Since the Obamas are on their way out, let me say some final words.
The first time I saw Barack Obama on TV it was 2004. My family and I were in Washington, DC during the DNC. I remember seeing a bunch of young people scurrying off the metro in DNC shirts. I figured they were interns. There was some buzz that a well-spoken, poised junior senator was set to speak. And speak he did. And his beautiful wife and small daughters joined him on stage. What a nice family.
Fast forward to 2007. There’s all this talk that Barack Obama should run for president. The same way I remember people pushing Colin Powell to run. Except Colin Powell was much more emphatic in his response, whereas it seemed Obama was entertaining it. I was against it in the beginning. I thought he should finish his senate term and then run. Welp, he decided to run.
Obama stopped in Ames, IA early in the campaign, early 2007. It was a Sunday and he was to be at the Hilton Coliseum on the campus of Iowa State University. I was a graduate student there and my friend Ese and I made plans to see him. But we weren’t missing church.
So after church, we bolted. Even though there was snow on the ground, I was in my best black heels, jeans and a white shirt. I stepped gingerly in the snow and ice until we made it inside. The place was packed. There were tables set up giving out buttons and pamphlets with “change” written on them. We finally were able to get a view of the stage from the nosebleed section. I could see Obama as a small figure, casually walking and demonstrating some concept with his hands. You know the way he does. By the time we got situated, Obama thanked the crowd and wished them well.
We had missed it!
But it wasn’t a total loss. We picked up some merch on the way out.
Fast forward to 2008. Presidential debates. I am now back in Memphis, living at home and trying to find a job. My previous employer had laid me off in the “economic slowdown” (I believe Bush still called it this in early 2008, not wanting to acknowledge the recession). I seriously considered volunteering to work Obama’s campaign. My job prospects were bleak. I watched the news everyday. Remember those bleak job numbers?

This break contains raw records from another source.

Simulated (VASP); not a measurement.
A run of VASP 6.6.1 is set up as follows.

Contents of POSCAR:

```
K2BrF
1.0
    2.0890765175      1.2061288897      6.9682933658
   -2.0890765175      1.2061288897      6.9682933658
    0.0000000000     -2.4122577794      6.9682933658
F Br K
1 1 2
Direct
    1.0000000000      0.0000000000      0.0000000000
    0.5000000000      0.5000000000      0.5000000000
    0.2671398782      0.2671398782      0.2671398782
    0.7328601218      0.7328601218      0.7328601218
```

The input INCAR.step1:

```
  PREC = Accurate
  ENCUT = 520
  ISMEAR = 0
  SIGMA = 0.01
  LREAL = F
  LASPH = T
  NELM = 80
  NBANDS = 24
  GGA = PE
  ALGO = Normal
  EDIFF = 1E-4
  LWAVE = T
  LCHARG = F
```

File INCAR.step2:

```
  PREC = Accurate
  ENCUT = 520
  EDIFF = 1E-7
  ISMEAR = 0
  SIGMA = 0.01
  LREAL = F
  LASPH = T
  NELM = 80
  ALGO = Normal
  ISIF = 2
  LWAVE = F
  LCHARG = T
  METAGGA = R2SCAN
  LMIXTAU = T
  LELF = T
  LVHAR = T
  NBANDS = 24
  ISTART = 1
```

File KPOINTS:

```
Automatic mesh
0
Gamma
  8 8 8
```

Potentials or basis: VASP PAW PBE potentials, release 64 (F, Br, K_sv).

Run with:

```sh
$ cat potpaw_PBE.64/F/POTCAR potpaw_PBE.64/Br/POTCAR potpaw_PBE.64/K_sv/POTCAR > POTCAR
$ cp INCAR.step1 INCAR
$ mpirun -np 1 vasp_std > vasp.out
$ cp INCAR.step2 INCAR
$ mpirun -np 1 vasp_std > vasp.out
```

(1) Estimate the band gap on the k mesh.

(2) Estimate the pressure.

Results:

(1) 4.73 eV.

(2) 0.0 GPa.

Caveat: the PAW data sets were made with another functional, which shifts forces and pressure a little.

I started 2008 being pro-Hillary. Well, really pro-Bill, but she was the next best thing. She was what I knew. I don’t remember an exact phrase that Obama said, but after a while, the “change” message started to resonate with me. Perhaps I was being too cynical about politics. Looking back 8 years, I don’t agree with everything Obama did. He turned out to be much more of a moderate than the liberal he ran as. I know the left thought he was a poor negotiator, that he gave away too much with little in return or that he didn’t go far enough in some areas. The right thought he went too far. The balancing act Obama tried to juggle, trying to give each side something it wanted, although admirable, I believe, was his downfall. He seemed to waffle in the middle a lot and maybe what he didn’t realize was not choosing is a choice as well.
I try to think of other ways he could have handled things. There are a million. Imagine if he wasn’t so accommodating. Imagine if he wasn’t such a thorough thinker that he didn’t suffer from analysis paralysis. (I recall some of his earlier speeches seem to have this quality. Seems later he became much bolder in his opinions. Especially when it came to matters of race, BLM, police brutality he started to speak up towards the end.) There were times early on when I thought “why doesn’t he just piss someone off?” Just take a stand. Any stand. Yet, would he be so popular, especially among Democrats, had he taken this approach?
I know some people were disenchanted with him in 2012. Frankly, I didn’t think he had lived up to all his hype either. But what politician does? I know Obama ran in 2008 as the non-politician, the “if you put lipstick on a pig, it’s still a pig” (which is a political statement that many politicians used in the past which effectively made him a politician) candidate, but he was a politician. And after Romney’s “47%” debacle who was left but Obama. So I gave him another shot.
Talk about someone who considers every side of the issue! I know news commentators called him “too professorial” (which I found ironic after they dragged Bush through the mud for being “the decider”), too elite, too out of touch with everyday Americans, that he talked over everyone’s heads. Frankly, I appreciated his in-depth coverage. From his accomplishments to his failures, from his singing “Let’s Stay Together” to his dance moves, for what it’s worth, Mr. President, you made a believer out of me.